Is This The End Of Netflix Streaming Video?

| About: Netflix, Inc. (NFLX)

Amazon (NASDAQ:AMZN) made a deal with Epix that will bite into Netflix's (NASDAQ:NFLX) subscriber base for the next few years to come.

The deal, announced today, will allow Amazon Prime Instant Video subscribers access to movies from Epix studio partners - Viacom Inc.'s (NYSE:VIA) Paramount Pictures, Metro-Goldwyn-Mayer Pictures, and Lions Gate Entertainment Corp. This announcement came only a few days after Amazon announced a deal with NBC to stream its content on Prime.

Amazon did not disclose the terms of the deal, but the company is "investing hundreds of millions of dollars to expand the Prime Instant Video library," Bill Carr, vice president of video and music at Amazon, said in a statement.

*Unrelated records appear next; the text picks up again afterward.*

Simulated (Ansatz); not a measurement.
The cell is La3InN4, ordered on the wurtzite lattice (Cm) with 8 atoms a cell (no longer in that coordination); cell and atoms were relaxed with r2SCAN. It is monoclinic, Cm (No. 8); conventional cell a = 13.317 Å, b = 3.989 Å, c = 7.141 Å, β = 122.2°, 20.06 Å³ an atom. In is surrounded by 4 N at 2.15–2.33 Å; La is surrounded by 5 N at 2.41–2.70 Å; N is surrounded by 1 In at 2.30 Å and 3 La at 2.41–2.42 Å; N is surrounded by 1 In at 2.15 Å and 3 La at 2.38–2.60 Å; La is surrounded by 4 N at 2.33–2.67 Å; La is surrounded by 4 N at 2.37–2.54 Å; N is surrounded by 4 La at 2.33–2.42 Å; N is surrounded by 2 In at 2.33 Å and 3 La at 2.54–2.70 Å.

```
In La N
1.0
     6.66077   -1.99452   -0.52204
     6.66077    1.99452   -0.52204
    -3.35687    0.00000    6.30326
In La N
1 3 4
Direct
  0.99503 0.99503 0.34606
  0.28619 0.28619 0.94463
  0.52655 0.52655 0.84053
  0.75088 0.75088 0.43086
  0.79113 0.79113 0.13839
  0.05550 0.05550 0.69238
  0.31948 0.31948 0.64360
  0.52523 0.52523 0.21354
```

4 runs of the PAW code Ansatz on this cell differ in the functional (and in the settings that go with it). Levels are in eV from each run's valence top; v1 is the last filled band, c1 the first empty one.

Netflix has been paying Epix $200 million per year since 2010 for the exclusive rights to stream movies to U.S. customers. Netflix'sexclusive deal expires in September.

The reason why this deal will significantly lose Netflix customers, is because Amazon can undercut Neflix in pricing and have more of a video selection than Netflix. Amazon can do this because streaming videos are just a portion of the service given to Amazon Prime customers. Amazon will be willing take a hit in profits on streaming video just to get more loyal Prime customers.

However, practically Netfilx's whole business is streaming movies and shows. The company needs to make a profit in this business, while Amazon doesn't have to.

Netflix's historical decline has been sad and surprising for many people. In the beginning, Netflix had started a new standard for how people watch movies and shows. However, for Netflix to continue to thrive, it had to be run very tightly and consistently grow its content. It would have to undercut its competition through volume. It is clear now that Netflix doesn't have the resources to do this, but big companies like Amazon, Apple (NASDAQ:AAPL) and Verizon (NYSE:VZ) do. Earlier this year, Netflix's contract with Starz ended. Netflix didn't want to pay the increased costs for its content. If Netflix won't pay it, then other video streaming services, like possibly Amazon, will.

Amazon Prime has plenty of room to grow and gain subscribers. At the moment, it isn't an option to watch Amazon Prime on most TVs. People are just starting to talk about and recommend it. As more people talk about Amazon Prime's great new content, more customers will leave Netflix to move over to Amazon Prime.

If there is anyone to blame for Netflix'sdecline, it would be its CEO, Reed Hastings. He was overly optimistic and cocky about his company. He believed it had a significant barrier to entry.

At the height of his over-exuberance, in 2011, he had Netflix buy back $200 million worth of shares at an average price of $222. The company could've used that money to acquire more streaming videos and expand to other countries instead of buying back stock when it was at its peak. Now for the company to expand, it must raise capital. In November, 2011, it raised $400 million in cash by issuing stock and convertible bonds.

He had grand dreams for how big Netflix would eventually become. Those dreams need to be set to the side at this point and Netflix just needs to figure out how to survive. There are other avenues it can take aside from streaming video. It could just play obscure movies and specialize in specific genres that its competitors wouldn't have. It could also mostly focus on its own content, which it is already doing.

It would be quite a transition for Netflix to change from a company doing streaming videos of popular movies and shows, to one of just doing mainly its own content. This would require, in effect, revamping the whole company. This kind of transition will require the company to take losses for an extended period of time, which would likely require more capital raises. I believe there isn't much upside at this point for NFLX and the stock could easily halve in value or more in the next year, even at its current lows.

Disclosure: I am short NFLX. I wrote this article myself, and it expresses my own opinions. I am not receiving compensation for it (other than from Seeking Alpha). I have no business relationship with any company whose stock is mentioned in this article.